This is an archive of the discontinued LLVM Phabricator instance.

[ELF] - Fix of 22906, referencing __start or __stop should keep the section from GC.
ClosedPublic

Authored by grimar on Feb 22 2016, 4:36 AM.

Details

Summary

This fixes the https://llvm.org/bugs/show_bug.cgi?id=22906 bug.

In GNU Binutils, a reference to start or stop is sufficient to prevent the section from being garbage collected.

This patch is a bit different in behavior: we just do not reclaim sections if their section names are valid C identifiers.
So it does not matter of start/stop symbols are referenced.

Diff Detail

Repository
rL LLVM

Event Timeline

grimar updated this revision to Diff 48667.Feb 22 2016, 4:36 AM
grimar retitled this revision from to [ELF] - Fix of 22906, referencing __start or __stop should keep the section from GC..
grimar updated this object.
grimar added reviewers: ruiu, rafael.
grimar added subscribers: llvm-commits, grimar.
emaste added a subscriber: emaste.Feb 22 2016, 5:13 AM
emaste added inline comments.Feb 22 2016, 5:18 AM
ELF/MarkLive.cpp
83 ↗(On Diff #48667)

Is the input->output section name mapping necessary? Those section names are not valid C identifiers anyhow.

ed added a subscriber: ed.Feb 22 2016, 6:05 AM

Unfortunately, this patch doesn't apply cleanly against LLD 3.8.0-rc2. If you generate a patch against that version of LLD, I'll perform a package build to see if it was fixing the issue I was running in to specifically. Thanks!

ruiu edited edge metadata.Feb 22 2016, 2:54 PM

Although I understand the point of this patch, is this significant? Do you need this to link some specific program?

ed added a comment.Feb 23 2016, 12:19 AM
In D17502#359151, @ruiu wrote:

Although I understand the point of this patch, is this significant? Do you need this to link some specific program?

Yes. The unit testing binary for CloudABI's C library: https://github.com/NuxiNL/cloudlibc.

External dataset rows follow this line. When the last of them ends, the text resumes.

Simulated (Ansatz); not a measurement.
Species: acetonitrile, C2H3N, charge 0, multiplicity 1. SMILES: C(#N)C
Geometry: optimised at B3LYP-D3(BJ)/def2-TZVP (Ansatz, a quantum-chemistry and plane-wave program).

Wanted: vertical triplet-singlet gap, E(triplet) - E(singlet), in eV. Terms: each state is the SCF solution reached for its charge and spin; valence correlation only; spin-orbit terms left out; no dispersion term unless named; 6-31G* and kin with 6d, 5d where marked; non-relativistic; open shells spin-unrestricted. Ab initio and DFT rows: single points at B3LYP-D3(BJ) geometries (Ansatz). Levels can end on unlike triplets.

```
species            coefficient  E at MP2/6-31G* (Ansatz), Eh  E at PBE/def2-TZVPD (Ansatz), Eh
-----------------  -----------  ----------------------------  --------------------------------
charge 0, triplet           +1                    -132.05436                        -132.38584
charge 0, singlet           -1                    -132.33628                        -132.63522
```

Each of the individual unit tests place a structure in a separate section, so they are registered automatically. The unit testing binary's entry point then iterates over all of the structures placed in this section and invokes the callbacks. Relevant sources:

https://github.com/NuxiNL/cloudlibc/blob/master/src/include/testing.h#L74-L101
https://github.com/NuxiNL/cloudlibc/blob/master/src/libc/testing/testing_execute.c#L28-L30

CloudABI recently switched over to LLD on x86-64. The only regression we run in to compared to GNU ld is this specific issue.

In D17502#358468, @ed wrote:

Unfortunately, this patch doesn't apply cleanly against LLD 3.8.0-rc2. If you generate a patch against that version of LLD, I'll perform a package build to see if it was fixing the issue I was running in to specifically. Thanks!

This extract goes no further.